So I decided to move forward with the previous thread discussions and upgraded my desktop, I moved from a 4th Gen i7 (8 Core no threading) to the Ryzen (16 Core 32 Thread). In addition, to support the new CPU added all the latest parts, a top-end motherboard, new RAM, and M.2 SSD HDs.
And ... disappointingly, I barely note any performance improvements, in fact, might even be slower. I have a number of strategies that I am familiar with back-testing and optimization and comparing the speed across each machine. During the test, it registers the 8 threads vs 32 threads in the analysis window.
I notice CPU usage barely goes above 5%, see stats below:
Anyone has anyone seen similar or contradictory results?
Understand there is a decreasing performance with cores vs threads, however, even ignoring the threads, the processor is 5 years newer and has double cores. I would expect at a min it should half the time is taken with the old CPU.
I noticed decent improvement when I overclock the clock speeds but really should not need to do this.The only part I can think of is RAM, as both machines have 16GB but doubt 32GB would make any difference in this use case.
Any thoughts on how I could improve raw hardware performance (non-code options)?
Unfortunately your post does not include crucial information required to help you. Please follow this advice: How to ask a good question
CPU speed is irrelevant if your data can't be delivered any faster. If you don't get improvement over previous setup it just means that in the OLD SETUP you were already waiting for data.

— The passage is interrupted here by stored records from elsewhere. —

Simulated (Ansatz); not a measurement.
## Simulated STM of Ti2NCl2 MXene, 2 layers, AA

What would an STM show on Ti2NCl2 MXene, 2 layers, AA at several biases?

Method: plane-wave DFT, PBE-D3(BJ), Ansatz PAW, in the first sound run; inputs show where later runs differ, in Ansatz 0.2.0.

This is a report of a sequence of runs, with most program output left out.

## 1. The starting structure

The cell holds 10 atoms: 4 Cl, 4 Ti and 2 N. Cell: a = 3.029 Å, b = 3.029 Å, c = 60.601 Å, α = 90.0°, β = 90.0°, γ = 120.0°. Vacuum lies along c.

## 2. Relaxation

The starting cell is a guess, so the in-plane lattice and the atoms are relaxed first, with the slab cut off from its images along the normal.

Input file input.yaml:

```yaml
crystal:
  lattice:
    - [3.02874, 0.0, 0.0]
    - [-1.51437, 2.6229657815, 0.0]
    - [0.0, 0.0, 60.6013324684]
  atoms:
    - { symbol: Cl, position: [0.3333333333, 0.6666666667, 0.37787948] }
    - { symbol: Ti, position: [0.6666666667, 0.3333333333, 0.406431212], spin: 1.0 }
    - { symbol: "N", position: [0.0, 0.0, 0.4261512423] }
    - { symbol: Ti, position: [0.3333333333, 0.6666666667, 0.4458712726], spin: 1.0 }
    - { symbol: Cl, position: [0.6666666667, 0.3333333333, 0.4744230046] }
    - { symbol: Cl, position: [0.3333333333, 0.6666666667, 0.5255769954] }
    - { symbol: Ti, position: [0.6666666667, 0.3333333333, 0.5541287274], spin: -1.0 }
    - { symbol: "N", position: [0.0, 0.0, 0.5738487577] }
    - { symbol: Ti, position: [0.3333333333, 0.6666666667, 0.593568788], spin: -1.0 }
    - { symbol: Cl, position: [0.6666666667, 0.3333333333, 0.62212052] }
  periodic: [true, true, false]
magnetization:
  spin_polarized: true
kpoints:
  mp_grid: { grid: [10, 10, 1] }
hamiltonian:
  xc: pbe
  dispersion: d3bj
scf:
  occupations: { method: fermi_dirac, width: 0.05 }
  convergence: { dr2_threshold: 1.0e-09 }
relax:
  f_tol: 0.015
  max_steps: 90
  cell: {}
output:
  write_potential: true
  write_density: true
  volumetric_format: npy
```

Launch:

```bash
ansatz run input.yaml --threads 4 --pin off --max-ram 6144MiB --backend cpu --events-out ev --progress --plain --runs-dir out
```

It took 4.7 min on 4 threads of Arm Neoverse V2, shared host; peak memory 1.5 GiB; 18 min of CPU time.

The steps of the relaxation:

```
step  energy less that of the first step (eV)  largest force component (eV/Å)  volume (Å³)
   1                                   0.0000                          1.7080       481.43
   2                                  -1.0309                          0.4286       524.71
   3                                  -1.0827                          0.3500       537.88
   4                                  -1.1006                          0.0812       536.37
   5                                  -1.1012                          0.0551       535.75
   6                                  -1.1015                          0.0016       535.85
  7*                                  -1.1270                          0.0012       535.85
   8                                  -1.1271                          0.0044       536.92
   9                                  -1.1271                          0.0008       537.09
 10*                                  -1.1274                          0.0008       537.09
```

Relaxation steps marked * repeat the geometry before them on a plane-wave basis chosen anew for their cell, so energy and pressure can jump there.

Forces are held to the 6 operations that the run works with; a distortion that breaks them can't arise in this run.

Are you using 3rd party data source? For example Norgate?
If you observe what you described it typically means that you are WAITING FOR DATA.
The screenshot that you have included is NOT ENOUGH to give you the answer. It just shows that only small portion of symbols (1021 out of 33686) in in the cache, which may indicate wrong settings.
As I wrote many many times on this forum CPU can only be busy IF your formulas are complex. If your formulas are trivial, CPU will WAIT FOR DATA, especially if they are delivered by 3rd party source that are typically much slower than AmiBroker native database.
This year I’ve tried four different CPUs: 10900K, 5800X, 5950X and 11900K in quest for better Excel performance. And surprisingly only 11900K was able to produce speed what I was looking for
Ryzen 9 5950X was the main disappointment because most Windows applications are using only few cores and CPU load is about 5-10% in most scenarios. Also I didn’t like high temperatures in light work
I am still working on database before transferring it to AmiBroker, so can not give you feedback in AB experience with this processors. But seems like something bottlenecking your performance. You can try with local database for example and compare results
Thanks Tomasz, this makes sense, I have read the info on threading.
I am using Norgate Premium data. The waiting for data option, appears likely, as the CPU utilization is so low. Is there any steps I can take to improve this, or is this Norgate limits?
Per other threads I have set the cache to half RAM, so 8GB, didn't make much difference, and also put settings to load all 32000 symbols to cache.
Thanks Ector, I was wondering whether there might be something in the AMD vs Intel. I do some testing with a seperate local DB vs Norgate, and update with performance.
Regarding Norgate, see previously mentioned thread:
Regarding helping you, I need to re-iterate this again, please follow this advice: How to ask a good question
without FORMULA, without description on WHAT you are doing (precisely, not vaguely - tell exactly if you are running backtest or optimization, on how many symbols, how many data bars, how many optimization steps, etc, ALL details), without screenshot from "INFO" tab, one can not give you any answers.